While students at Berkeley have earned a reputation for silencing opposing viewpoints with violence, the university itself seems to have faltered in its reputation as an educational institution.
Times Higher Education down-ranked UC Berkeley in its annual university ranking report for 2017-2018. The California-based university is known for its dominant liberal ideology, and, more recently, the administration quashing talks by controversial speakers accused of spreading wrongthink ideas. While it is not clear whether the violent riots aimed at quelling the expression of opposing viewpoints contributed to its decline, Berkeley fell eight ranks, from #10 last year, to #18, with a new score of 84.3 percent. That’s a solid “B” grade by Berkeley’s own grading scale which, by way of analog, were it a sanitation rating at a restaurant, would leave much to be desired.
By comparison, Berkeley’s #10 rank last year was an improvement from the previous year’s #13, which makes the effective rate of decline much more significant, showing an 11-point reversal from last year’s rating trend.

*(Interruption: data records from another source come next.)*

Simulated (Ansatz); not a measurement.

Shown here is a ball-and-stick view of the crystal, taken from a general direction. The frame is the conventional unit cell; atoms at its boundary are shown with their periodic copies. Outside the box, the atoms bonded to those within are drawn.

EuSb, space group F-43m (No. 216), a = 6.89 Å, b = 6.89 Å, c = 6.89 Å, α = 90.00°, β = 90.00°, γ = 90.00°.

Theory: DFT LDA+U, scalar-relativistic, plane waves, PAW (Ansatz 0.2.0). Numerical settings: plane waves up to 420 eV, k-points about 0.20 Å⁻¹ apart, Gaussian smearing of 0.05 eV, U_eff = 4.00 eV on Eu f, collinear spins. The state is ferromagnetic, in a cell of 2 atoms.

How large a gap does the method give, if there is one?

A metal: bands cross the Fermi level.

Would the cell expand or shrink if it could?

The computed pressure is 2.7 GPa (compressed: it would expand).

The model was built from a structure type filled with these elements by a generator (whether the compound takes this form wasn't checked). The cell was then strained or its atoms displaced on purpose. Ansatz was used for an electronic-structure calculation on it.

Berkeley has become a hot topic in the last year for its tendency to support silencing opposing viewpoints, which, as a state institution, is a flagrant violation of constitutional protections against government censorship. Private schools and companies, by comparison, are not beholden to the Constitution, and are not obliged to protect the right to free expression. The distinction is not always made clear on either side of the debate, but is a necessary distinction to make in any informed conversation on the topic.